Occupation or vocation?
JUNE 11 — Do you have a friend who is a sub-editor? I do. Maybe you do too.
Your sub-editor friend, or “sub”, is a writer’s safety net. Throw grammar gaffes, knotty sentences, wrong references and potential libel at the sub, and he/she will fix it — all without getting any of the following praise for quality.
Indeed, none is expected. And therein lies the alluring pull for the hidden masochist: Subs are often unsung heroes. It involves being selfless, sacrificing time and effort every day for little more than the personal satisfaction of a day’s job well done. But what many perhaps do not realise is that a sub sacrifices more than just time and effort. Becoming a sub is a lifelong vocation.

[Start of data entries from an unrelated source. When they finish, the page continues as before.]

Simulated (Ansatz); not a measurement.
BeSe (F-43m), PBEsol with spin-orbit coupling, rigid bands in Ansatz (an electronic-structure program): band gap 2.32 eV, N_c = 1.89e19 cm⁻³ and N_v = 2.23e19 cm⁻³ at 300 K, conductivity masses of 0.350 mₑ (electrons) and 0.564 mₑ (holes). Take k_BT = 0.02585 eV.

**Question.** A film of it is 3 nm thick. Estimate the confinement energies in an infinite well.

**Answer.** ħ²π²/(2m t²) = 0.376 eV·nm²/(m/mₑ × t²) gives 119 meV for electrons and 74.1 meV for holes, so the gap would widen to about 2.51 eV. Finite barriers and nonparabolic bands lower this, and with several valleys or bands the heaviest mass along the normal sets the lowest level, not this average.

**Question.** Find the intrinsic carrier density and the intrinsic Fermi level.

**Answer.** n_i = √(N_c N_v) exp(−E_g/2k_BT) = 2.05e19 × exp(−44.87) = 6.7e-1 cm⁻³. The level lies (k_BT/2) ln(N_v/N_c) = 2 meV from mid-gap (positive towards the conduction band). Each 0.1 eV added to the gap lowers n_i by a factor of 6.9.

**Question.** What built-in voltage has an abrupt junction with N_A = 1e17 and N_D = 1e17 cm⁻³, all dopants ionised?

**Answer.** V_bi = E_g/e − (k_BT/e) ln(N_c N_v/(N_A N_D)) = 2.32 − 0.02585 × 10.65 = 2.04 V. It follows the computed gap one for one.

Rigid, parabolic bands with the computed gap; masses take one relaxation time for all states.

To be a good sub, your friend must possess a strong innate desire for correctness. Every sub, in varying measures, is a perfectionist at heart — genuinely wanting language, structure and punctuation to be correct and perfect beyond the call of duty. It is perhaps a habit that is often repressed outside the profession. We all know an insufferable know-it-all who is always pointing out wrongs... who wants to be that person to their friends?
And so the desire shrinks into faint, occasional urges, always ignored when the perceived mistake is insignificant, always diplomatically conveyed only when absolutely necessary. But it is the opposite for the sub.
In this line of work, however, needs necessitate that innate need for correctness. That sense of paranoia is the sub’s main virtue. That often annoying habit of always checking, correcting, is practically a job requirement. For hours, every day, the sub walks into the office armed with suspicion, weighing every word and sentence with eyes of distrust.
And when your job requires your sense of paranoia to be heeded day in, day out, the habit inevitably spills over into your personal life. Clocking out does not mean switching off, even if you want to.
A sub friend once lamented this effect. Reading a novel by his favourite author, the habit quietly snuck up on him… and he started subbing. His eyes and mind left the story, now following the commas and dashes, the apostrophes and full stops.
It was only some paragraphs later that he caught himself. He groaned as he tracked back, trying to find where his reading turned to subbing so he can start over.
And it happened to him quite a few times — with the same novel.
All subs, past and present, everywhere, have the same story to share in one form or another. The habit takes on a life of its own, amplified to terrifying strength by countless hours of determined use. By their own volition, a sub’s eyes notice mistakes and inaccuracies everywhere they look, leading to hours of quiet obsessing afterwards.
As the Internet meme aptly points out, what has been seen cannot be unseen. Especially so if it is an error that cannot be corrected.
For English subs in Malaysia, it is worse. While many Malaysians can speak and understand English, not many are at a level where grammatical errors are rare. Worse still, some do not realise the latter fact. Errors and inaccuracies pervade many aspects of Malaysian day-to-day life, to the woe of the sub.
My former colleagues, all former sub-editors but who have since moved on to other roles, admitted to suffering the same affliction. It takes many forms: excessively proof-reading that email before it’s sent out, accidentally subbing a novel, the list goes on. But the form is irrelevant.
The truth is that once you become a sub, there is no turning back. Once a sub, forever a sub.
* The views expressed here are the personal opinion of the columnist.